FCA and FSCS: “Investors should do more research”

FCA and FSCS call for investors to conduct more research to protect themselves against crooks and online scammers…

A survey by the Financial Services Compensation Scheme (FSCS) and Financial Conduct Authority (FCA) found that many investors avoid doing due diligence because they found the process “complicated” and “time consuming.”

According to the results of the study, 42% of Britons aged 18 to 24, who have money in investments, claim their latest investment was made while:

  • At the pub
  • Sitting in bed
  • Watching TV
  • Coming back from a night out

At I&L, we always emphasise that investors conduct proper due diligence. Making investments while inebriated at the pub is something we’d definitely not recommend.

We’ve previously delved into what types of investment scams to look out for. But a popular way of pushing people into investing online is a “good deal” with a limited time frame.

Investors avoid due diligence

It’s become dangerously easy to invest in a scam simply by clicking a button on your smart phone.

When asked which tasks they spent most time on, consumers said:

  1. Choosing a holiday
  2. Laundry
  3. Buying a car
  4. Checking social media

Investors prioritised all of these matters over due diligence.

FSCS spokesperson Lila Pleban said: “With almost two in five adults holding investments in the UK, there’s clearly a growing appetite to start investing as online platforms are making it easy and accessible for everyone.

But as our findings show, carving out time to research and look into investment opportunities is not always top of people’s to-do lists and unfortunately, which puts them at a higher risk of being scammed or putting their money with an unprotected platform or provider.”

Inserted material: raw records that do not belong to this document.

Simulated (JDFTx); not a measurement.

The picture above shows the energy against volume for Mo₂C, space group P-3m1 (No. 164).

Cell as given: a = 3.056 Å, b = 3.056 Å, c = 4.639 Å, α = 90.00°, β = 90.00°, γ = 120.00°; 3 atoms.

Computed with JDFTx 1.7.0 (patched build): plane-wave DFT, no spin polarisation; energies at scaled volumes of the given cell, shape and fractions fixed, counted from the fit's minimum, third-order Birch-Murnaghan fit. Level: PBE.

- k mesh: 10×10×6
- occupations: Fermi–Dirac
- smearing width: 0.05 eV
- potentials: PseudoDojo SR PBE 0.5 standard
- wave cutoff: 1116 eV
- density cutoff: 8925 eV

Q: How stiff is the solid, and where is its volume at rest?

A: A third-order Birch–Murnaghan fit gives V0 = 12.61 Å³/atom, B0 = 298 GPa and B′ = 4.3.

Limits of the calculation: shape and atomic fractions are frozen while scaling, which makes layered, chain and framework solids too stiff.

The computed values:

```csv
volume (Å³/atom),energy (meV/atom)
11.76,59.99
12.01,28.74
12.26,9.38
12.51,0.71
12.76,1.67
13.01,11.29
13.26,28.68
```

Investment tips and advice

As a reminder, here are a few basic tips on how to protect yourself against online scams:

  1. Familiarise yourself with warning signs such as unsolicited contact, pressure to decide within a set time, and unrealistically high returns
  2. Check the FCA Warning List, which tells you if the firm you’re dealing with is operating without FCA authorisation.
  3. Be wary of unregulated investments. It’s always safer to go with regulated investments, especially if you’re investing your pension or life savings
  4. Confirm that your investment is eligible for FSCS protection with the new Investment Protection Checker

Just a basic amount of due diligence can make a huge difference. Think about the amount of wasted moments people spend scrolling on social media. We could avoid much heartache by spending a fraction of that time doing due diligence on investment prospects.